Question

Several blocks of magnesium are fixed to the bottom of a ship to: (a) Keep away the sharks (b) Prevent action of water and salt (c) Make the ship lighter (d) Prevent puncturing by under sea rocks

Short answer

(b) Prevent action of water and salt.

Step-by-step solution

Understand the Role of Magnesium Blocks

Magnesium blocks are used as sacrificial anodes to protect other metal parts of the ship, typically made of iron or steel. These blocks corrode first due to their higher electrochemical reactivity compared to iron or steel.

Identify the Protective Function

The correct answer refers to a process called cathodic protection. Magnesium prevents the metal parts of the ship from corrosion caused by the electrochemical action in saltwater, protecting the ship's structure from degrading over time.

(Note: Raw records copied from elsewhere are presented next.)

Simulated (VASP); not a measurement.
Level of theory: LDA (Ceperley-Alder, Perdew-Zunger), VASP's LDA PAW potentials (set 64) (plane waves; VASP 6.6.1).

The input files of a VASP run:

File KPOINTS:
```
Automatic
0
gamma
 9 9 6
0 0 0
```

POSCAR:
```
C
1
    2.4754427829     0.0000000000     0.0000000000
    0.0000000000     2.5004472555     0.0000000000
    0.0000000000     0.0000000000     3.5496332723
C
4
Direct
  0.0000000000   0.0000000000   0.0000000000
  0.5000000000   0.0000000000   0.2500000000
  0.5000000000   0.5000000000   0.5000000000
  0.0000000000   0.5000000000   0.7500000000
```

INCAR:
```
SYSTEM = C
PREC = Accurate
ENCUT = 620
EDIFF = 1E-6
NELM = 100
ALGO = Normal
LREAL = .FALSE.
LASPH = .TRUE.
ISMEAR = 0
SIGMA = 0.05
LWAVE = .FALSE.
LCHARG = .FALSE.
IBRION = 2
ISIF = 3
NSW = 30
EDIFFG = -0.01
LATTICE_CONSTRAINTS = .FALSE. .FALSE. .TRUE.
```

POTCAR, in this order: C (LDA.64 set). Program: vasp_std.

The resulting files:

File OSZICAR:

Eliminate Incorrect Options

Evaluate each option considering the actual purpose of magnesium blocks: they do not repel sharks, float the ship, or protect from physical impacts, such as puncturing from rocks.

Select the Correct Answer

Having examined the role of magnesium as outlined in Step 2, the correct option to the question is prevention of corrosion due to water and salt exposure, which corresponds to option (b).

Key concepts

Sacrificial Anode

In the realm of corrosion prevention, a sacrificial anode plays a crucial role. It is a component made from a metal that is more reactive than the metal it protects. When in contact with an electrolyte like saltwater, the more reactive metal will corrode first. This deliberate corrosion is what saves the other metal.
Although different metals can be used, magnesium is a common choice for sacrificial anodes because of its high reactivity. When magnesium is fixed to the bottom of a ship, it will naturally corrode and generate a protective effect. This is because magnesium gives up its electrons more willingly than the ship’s hull material, which is typically steel.

• The sacrificial anode corrodes first, hence the name 'sacrificial'.
• It is a practical solution in maritime environments.
• Maintains the integrity of important structural materials.

By sacrificing the magnesium, the integrity of the ship's hull is preserved, extending its lifespan.

Corrosion Prevention

Corrosion is a natural process that deteriorates metal materials due to reactions with environmental elements like air and water. Preventing corrosion is essential, especially in marine environments where saltwater acts as a catalyst.
The technique known as cathodic protection, in which sacrificial anodes like magnesium are used, is a common solution. This method effectively shifts the corrosion process to the less critical sacrificial anode, leaving the primary structure intact.

• Corrosion prevention is about safeguarding valuable assets.
• It involves both chemical and physical processes.
• Requires periodic maintenance to replace corroded anodes.

By continuously replacing these anodes, ships and other metal structures in harsh environments can be protected over time.

Electrochemical Reactivity

Electrochemical reactivity is a key concept when it comes to understanding how sacrificial anodes work. Reactivity refers to an element's tendency to lose electrons and undergo a chemical reaction. In the context of cathodic protection, metals with high electrochemical reactivity are used because they lose electrons readily.
The more reactive a metal, the more likely it is to donate electrons, thereby corroding faster. This is why magnesium is often selected as a sacrificial anode. It has a higher potential to lose electrons compared to steel, making it a good choice for protecting steel structures.

• High reactivity equals greater protection for less reactive metals.
• Used extensively in marine and coastal infrastructure.
• Reliability depends on correct placement and management of anodes.

It's about using the natural properties of metals to control where and how corrosion occurs, ensuring only the sacrificial anode is affected.